House Republicans today walked out of the chamber en masse to protest the Democratic leaders’ refusal to revisit an update of the nation’s domestic wiretapping rules before the current law expires at midnight tomorrow.
Minority Leader John A. Boehner of Ohio led the walkout, saying Democrats were playing political games by calling a vote on contempt charges against White House chief of staff Josh Bolten and former White House counsel Harriet Miers in the 2006 firing of U.S. attorneys.
Republicans say that the wiretapping law should be addressed first and is paramount to national security must be not be allowed to expire.
But House Democrats say they are willing to let the surveillance law lapse Saturday without replacement legislation rather than rush through a bill at the last minute.
The House yesterday rejected a Democratic proposal for a temporary 21-day extension to the nation’s domestic wiretapping laws, setting up a showdown with President Bush, who is insisting on a permanent fix before the current extension expires in two days.
The biggest dispute is a Republican demand to give telecommunications companies legal immunity for their participation in a domestic spying program the president began shortly after the September 11 terrorist attacks. The secret program circumvented a court that oversees such activities.
President Bush supports a Senate bill passed Tuesday that includes the immunity provision, saying it’s necessary because phone companies should not be penalized for helping defend the nation against terrorism. The House passed its own version late last year that doesn’t include the immunity provision.

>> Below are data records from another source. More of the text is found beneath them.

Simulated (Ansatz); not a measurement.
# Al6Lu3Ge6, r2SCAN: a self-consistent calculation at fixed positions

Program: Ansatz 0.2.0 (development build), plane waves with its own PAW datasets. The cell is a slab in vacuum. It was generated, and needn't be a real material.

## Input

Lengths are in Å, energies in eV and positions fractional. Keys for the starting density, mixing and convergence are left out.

In todays vote, the House voted 223-32 to hold Mr. Bolten and Ms. Miers in contempt, setting up a possible legal showdown with the Bush administration.
The White House says the roles of Mr. Bolten and Ms. Miers in the attorney firings are protected under executive privilege. Democrats disagree, sayings the president is constitutionally bound to allow the two to testify as party of a Congressional inquiry.
The White House said the Justice Department will not ask the U.S. Attorney to pursue the House contempt charge.
White House counsel Fred Fielding has agreed to make officials and documents available behind closed doors and off the record, but the House Judiciary Committee rejected the offer as inadequate.
The original 1978 FISA law requires the government to obtain a warrant from a special court to conduct foreign intelligence surveillance in the U.S. But changes in telecommunications technology have forced the government to sometimes obtain warrants to spy abroad, because foreign phone calls and other electronic communications now often travel through U.S. networks.
Congress in August passed a six-month FISA extension after Democrats and Republicans failed to reach a compromise on the immunity provision. The extension was to expire Feb. 1, but Congress last month agreed to another 15-day extension.